The Worrells hired Accident Cleaners and Restoration to clean the shed, and they assigned benefits to the firm. The cleaning company then filed a claim with Farm Bureau, which denied it, citing the pollution exclusion. The family filed suit and the county court entered a summary judgment in the Worrells’ favor, for $4,104, plus interest, attorney’s fees and costs.
The homeowner’s policy exclusion notes that the policy will not cover losses caused by: “Discharge, dispersal, seepage, migration, release or escape of pollutants unless the discharge, dispersal, seepage, migration, release or escape is itself caused by a Peril Insured Against under Coverage C of this policy.”
“Pollutants” means any solid, liquid, gaseous or thermal irritant or contaminant, including smoke, vapor, soot, fumes, acids, alkalis, chemicals and waste. Waste includes materials to be recycled, reconditioned or reclaimed, the policy reads.
The appellate judges held that the exclusion was clearly worded, but blood does not meet the definition of a pollutant or a waste product. Very similar policy language was declared unambiguous by a 1998 Florida Supreme Court decision, Deni Associates vs. State Farm Fire & Casualty Insurance, the court noted.

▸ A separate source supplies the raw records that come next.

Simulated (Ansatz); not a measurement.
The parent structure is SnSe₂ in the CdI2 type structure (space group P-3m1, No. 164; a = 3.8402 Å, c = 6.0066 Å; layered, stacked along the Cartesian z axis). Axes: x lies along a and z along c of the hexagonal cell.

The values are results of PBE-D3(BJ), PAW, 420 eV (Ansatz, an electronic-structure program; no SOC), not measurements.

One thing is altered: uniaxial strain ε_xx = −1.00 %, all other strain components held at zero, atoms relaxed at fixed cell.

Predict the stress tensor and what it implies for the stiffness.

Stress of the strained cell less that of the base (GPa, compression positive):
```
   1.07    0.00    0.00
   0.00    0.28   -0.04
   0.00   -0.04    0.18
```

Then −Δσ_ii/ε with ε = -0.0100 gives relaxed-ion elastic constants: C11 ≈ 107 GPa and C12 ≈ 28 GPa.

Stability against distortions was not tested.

The fecal matter also was not excluded in the Worrell policy.
“Since we have determined blood is not a pollutant that would be excluded from the policy’s coverage—and that, as a result, the policy covers the restoration services secured by the Worrells — it is unnecessary to reach the same question as to the fecal matter,” 5DCA Judge Adrian Soud wrote. “The fecal matter, at most, is a concurrent cause of loss to the Worrells. The policy does not contain any language limiting the concurrent cause doctrine’s application to the pollution exclusion provision.”
The Worrells were represented by attorney Mark Nation. Virgil Wright and Julie Ogelsby represented Farm Bureau.